Submission from the Vicar of St Peter's,
I wish to make the following submission to the
House of Lords Select Committee on Religious Offences.
1. The Current Blasphemy Law applies only
to blasphemy against the doctrines of the Church of England likely
to incite a breach of the peace. In a multi-faith, and a highly
secularised society, such a law can only be used mischievously,
and I would suggest that it should be repealed. This in no way
damages the established nature of the Church of England.
2. I do not believe that the current blasphemy
law should be replaced with a law concerned with religious offences
and I do so for the following reasons:
(a) how do you define what is religion? Obviously
the mainstream faiths need to be included, but anyone can set
up a religion and some religions are definitely not recognised
by the Charity Commission, eg Scientology.
(b) most religions contain within them, sects
which disagree among themselves, and sometimes one sect will claim
itself to be the true faith and the other sects within the one
religion to be false. Any blasphemy law would quickly find itself
bogged down in this quagmire;
(c) all religions claim some faith in some
god and these gods are not necessarily equally sensitive to blasphemy.

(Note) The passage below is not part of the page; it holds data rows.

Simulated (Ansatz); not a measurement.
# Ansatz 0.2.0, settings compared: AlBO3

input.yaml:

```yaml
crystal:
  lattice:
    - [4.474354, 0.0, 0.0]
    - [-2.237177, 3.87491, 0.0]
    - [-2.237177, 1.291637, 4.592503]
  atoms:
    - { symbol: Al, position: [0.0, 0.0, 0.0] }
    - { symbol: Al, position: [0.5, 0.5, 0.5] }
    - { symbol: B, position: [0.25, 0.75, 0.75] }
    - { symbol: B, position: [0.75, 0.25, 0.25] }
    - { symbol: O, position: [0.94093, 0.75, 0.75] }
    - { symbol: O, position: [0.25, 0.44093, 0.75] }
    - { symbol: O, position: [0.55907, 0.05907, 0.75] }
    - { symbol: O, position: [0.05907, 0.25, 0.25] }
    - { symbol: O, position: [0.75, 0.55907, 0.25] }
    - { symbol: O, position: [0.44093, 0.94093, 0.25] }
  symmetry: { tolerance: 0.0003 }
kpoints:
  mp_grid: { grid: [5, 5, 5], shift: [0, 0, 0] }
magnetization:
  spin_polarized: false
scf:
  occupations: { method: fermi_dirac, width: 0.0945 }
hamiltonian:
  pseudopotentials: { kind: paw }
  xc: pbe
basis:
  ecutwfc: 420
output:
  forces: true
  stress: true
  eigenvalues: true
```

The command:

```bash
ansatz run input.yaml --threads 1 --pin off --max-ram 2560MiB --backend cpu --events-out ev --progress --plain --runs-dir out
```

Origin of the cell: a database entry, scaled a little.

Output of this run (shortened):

However, some are extremely sensitive and Islam would be included
among them. Any law against religious offences would rapidly become
socially divisive and seriously threaten the Queen's Peace. The
scope for religious and for social unrest would increase the racial
and cultural tensions of this country;
(d) the recent case under the Blasphemy Law,
Regina v Chief Metropolitan Stipendiary Magistrate ex parte
Choudhury indicates quite clearly that the principle under English
law of proving intention, would come under serious pressure, if
when the subjective emotional response of those alleged to have
been offended by a remark, would claim to be more important than
the intention. The emotional pressure on the Courts to undermine
this basic principle of English justice could result in disappointment,
verdicts being handed down which either undermined the principle
of intention, or rejected the subjective response as an adequate
basis for bringing a blasphemy charge.